Plus ca change

Here’s an interesting little passage I stumbled on recently.  See if it chimes for you the way it did for me:

“The formula is one of “near-tragedy”.  Four acts of tragic violence and guilt are followed by a fifth act of redemption and innocence regained.  “Near-tragedy” is precisely the compromise of an age which [does] not believe in the finality of evil.  It represents the desire…….to enjoy the privileges of grandeur and intense feeling associated with tragic drama without paying the full price. This price is the recognition of the fact that there are in the world mysteries of injustice, disasters in excess of guilt, and realities which do constant violence to our moral expectations. The mechanism……allows [the hero] to partake of the excitement of evil without bearing the real cost.”

Has this guy nailed the current malaise in Hollywood mainstream, or what??!!

Well…….

Not as such, no.

In fact, this is a quote from George Steiner’s The Death of Tragedy, which I’m re-reading for the first time in about twenty five years.  The book was published in 1961, based on lectures given even earlier, and takes as its subject matter (as you’d probably guess from the title) what has happened to tragic vision in art and literature since the time of Shakespeare.  The excerpt in question deals with the abject failure of the Romantics to carry on the Elizabethan/Jacobean torch in their own attempts at tragedy.  I’ve taken a couple of liberties with the original here to disguise it – [does] was in fact “did”, the elision in the fourth sentence hides the full phrasing “….the desire of the romantics to enjoy…..”, and in the final sentence “The mechanism of timely remorse or redemption through love – the arch-Wagnerian theme – allows the romantic hero to partake….”  It’s not contemporary Hollywood that’s under attack here – Steiner’s talking here mainly about a period from the late eighteenth century and into the nineteenth.

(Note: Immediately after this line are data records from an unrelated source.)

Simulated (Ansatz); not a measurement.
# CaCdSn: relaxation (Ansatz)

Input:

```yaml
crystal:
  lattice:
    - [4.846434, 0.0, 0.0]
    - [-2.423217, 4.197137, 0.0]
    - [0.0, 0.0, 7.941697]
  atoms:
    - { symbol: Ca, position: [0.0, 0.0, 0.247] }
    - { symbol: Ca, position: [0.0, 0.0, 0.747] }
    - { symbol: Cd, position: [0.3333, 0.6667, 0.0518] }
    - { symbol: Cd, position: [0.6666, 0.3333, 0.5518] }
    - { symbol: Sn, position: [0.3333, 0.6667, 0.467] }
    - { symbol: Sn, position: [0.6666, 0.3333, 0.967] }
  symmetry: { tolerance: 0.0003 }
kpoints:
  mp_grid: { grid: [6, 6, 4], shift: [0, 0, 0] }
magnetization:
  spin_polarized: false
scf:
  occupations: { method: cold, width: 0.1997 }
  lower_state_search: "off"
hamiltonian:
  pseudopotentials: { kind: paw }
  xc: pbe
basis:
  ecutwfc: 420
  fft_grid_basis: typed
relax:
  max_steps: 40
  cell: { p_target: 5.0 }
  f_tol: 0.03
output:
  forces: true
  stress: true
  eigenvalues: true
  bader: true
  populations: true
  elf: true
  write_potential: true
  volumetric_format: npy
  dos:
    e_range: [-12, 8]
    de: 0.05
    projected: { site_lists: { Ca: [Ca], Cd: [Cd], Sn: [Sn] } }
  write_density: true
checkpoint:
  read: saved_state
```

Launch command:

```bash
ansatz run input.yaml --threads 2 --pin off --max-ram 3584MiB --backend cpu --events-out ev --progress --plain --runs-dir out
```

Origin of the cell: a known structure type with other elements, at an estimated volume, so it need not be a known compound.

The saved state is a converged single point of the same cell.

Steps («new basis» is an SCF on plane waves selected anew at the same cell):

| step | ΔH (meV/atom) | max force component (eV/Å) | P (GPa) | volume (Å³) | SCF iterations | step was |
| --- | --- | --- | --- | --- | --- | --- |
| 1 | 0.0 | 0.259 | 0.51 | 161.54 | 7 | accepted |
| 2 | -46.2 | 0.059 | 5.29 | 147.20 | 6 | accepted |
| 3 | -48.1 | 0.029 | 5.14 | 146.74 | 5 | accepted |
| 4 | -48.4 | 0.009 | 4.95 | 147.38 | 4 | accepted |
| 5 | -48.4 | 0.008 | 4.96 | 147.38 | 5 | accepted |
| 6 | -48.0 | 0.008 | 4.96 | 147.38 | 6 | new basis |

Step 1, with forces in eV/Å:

But the cap does fit rather well, doesn’t it.

Anyway, it’s always nice to be reminded that the cultural tectonics you find yourself getting so hot under the collar about are not , in fact, some new and alarming Decay in the State of Things, but more often than not the simple re-iteration of age-old patterns in human behaviour.

What’s of most interest to me, though, re-reading this section of Steiner’s book, is the close parallel in didactics between the Romantics as he describes them and what seems to have happened to Hollywood movie making in the period since the rise of Reagan and, even more intensely, in the last ten years.

According to Steiner, the Romantics insisted on exemplary lessons in their story-telling – the Essential Goodness of Humankind, the Perfectibility of Man, the Redemptive Power of Remorse and Love – despite the corrosively detrimental effect it had on the drama itself, and this was why they failed dismally to produce any decent tragedy to compare with Shakespeare.

Now map that onto mainstream Hollywood’s similarly crass penchant for crowbarring into everything the endlessly recurring themes of:

  • the Noble Heroic Male (and latterly Perfect Family Man) who Triumphs over Evil, and goes home to wife and kids/gets the girl, apparently completely unscarred and untroubled by his trials,
  • the jeered at/put upon/low-born young No-Hoper (but with a Hidden Talent or Destiny), who Follows His Dreams and Shows Them All,
  • Stranded Fatherless (or Father-distant) Masculinity, redeemed at last through hideously unlikely father/son rapprochements,
  • and of course, latterly, to a sinister and alarming degree, the implication in the narrative of Gaaahd.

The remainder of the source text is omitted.